Winter is 7 years old, and dolphins can live for 50 years, Dame said.
David Yates, the aquarium's CEO, says Dolphin Tale draws visitors to Winter's home because the film is so closely tied to a real location. The name "Clearwater" is mentioned or shown several times in the movie.
One might assume that tourism generated by the film would begin to drop off after the movie left theaters. But Yates says it will have a long "afterlife" on DVDs, HBO, and later on the ABC Family network, ensuring that families will have many chances to be exposed to Winter's story. Several books also have been written about Winter. Wounded veterans and disabled children have also turned Winter's home into a place of inspiration.
Opened in the 1970s in what was once a sewage treatment plant, the current small aquarium has at times struggled to handle the overflow crowds generated by Dolphin Tale. The aquarium was 52,000 square feet before current construction projects that will expand it to 83,000.
Attendance has roughly quadrupled since the movie's release, with about 750,000 visitors last year to the aquarium and its movie prop exhibit. That's more than the Florida Aquarium, which reported 650,000 visitors last year.
Clearwater officials expressed confidence that Clearwater's aquarium could survive competition from Tampa's aquarium because Clearwater's aquarium will draw beach visitors and because it has a bonafide star in Winter. Florida Aquarium officials had no comment Thursday.
To help make its vision a reality, the Clearwater aquarium has hired a fundraising consultant. It will need to raise millions from donors and corporations, as well as from the city, county, state and federal governments.

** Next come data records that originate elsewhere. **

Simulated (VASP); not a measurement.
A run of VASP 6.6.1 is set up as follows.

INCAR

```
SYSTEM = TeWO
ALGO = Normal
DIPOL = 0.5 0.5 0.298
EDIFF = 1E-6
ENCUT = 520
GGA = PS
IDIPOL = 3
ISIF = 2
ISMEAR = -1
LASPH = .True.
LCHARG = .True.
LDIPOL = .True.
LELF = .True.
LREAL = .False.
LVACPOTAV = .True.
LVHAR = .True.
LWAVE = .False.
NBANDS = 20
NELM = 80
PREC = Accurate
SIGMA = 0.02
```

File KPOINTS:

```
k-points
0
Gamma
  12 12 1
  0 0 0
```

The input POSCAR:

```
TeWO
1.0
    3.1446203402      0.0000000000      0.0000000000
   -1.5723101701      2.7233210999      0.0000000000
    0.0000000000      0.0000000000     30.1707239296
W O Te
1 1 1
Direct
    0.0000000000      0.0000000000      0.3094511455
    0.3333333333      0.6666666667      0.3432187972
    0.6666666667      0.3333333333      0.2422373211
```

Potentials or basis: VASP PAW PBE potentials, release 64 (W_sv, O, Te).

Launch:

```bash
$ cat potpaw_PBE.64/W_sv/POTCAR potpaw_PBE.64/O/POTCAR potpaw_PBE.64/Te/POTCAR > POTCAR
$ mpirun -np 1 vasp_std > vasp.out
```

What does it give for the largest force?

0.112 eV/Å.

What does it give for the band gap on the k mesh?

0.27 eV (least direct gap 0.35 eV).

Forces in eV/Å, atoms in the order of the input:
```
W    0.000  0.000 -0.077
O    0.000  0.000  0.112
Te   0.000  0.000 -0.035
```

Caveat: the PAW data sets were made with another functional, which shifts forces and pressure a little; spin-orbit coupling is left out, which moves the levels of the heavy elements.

To cover the $160 million cost, the aquarium also anticipates spending $15 to $20 million from its own bank account, and getting $60 to $80 million through bank financing.
If a referendum passes and sufficient money is raised, construction on the new facility would begin in spring 2015 and finish in spring 2017, Dame said.
Getting the deal approved in a voter referendum is no guarantee. In 2000, Clearwater voters rejected a $200 million plan that would have transformed the downtown waterfront. They rejected a less ambitious proposal in 2004. But in 2007, they approved the construction of a downtown marina.
The two earlier referendums got resounding "no" votes because voters feared impacts to city-owned Coachman Park, a sprawling green space that is home to the annual Clearwater Jazz Holiday and is considered premium waterfront property. It remains to be seen if the City Hall site would engender similar opposition.
The presentation that aquarium officials will make to the City Council shows an optional proposal for changes at Coachman Park, but that will not be a part of the referendum and officials said they offered it just to demonstrate how the downtown waterfront could be redesigned.
Clearwater Beach activist Anne Garris, who helped torpedo two of the previous downtown referendums, said Thursday that she's mostly concerned that no buildings be added to Coachman Park. The park concept doesn't call for that. An aquarium supporter, Garris nevertheless wonders how much the plan would cost taxpayers.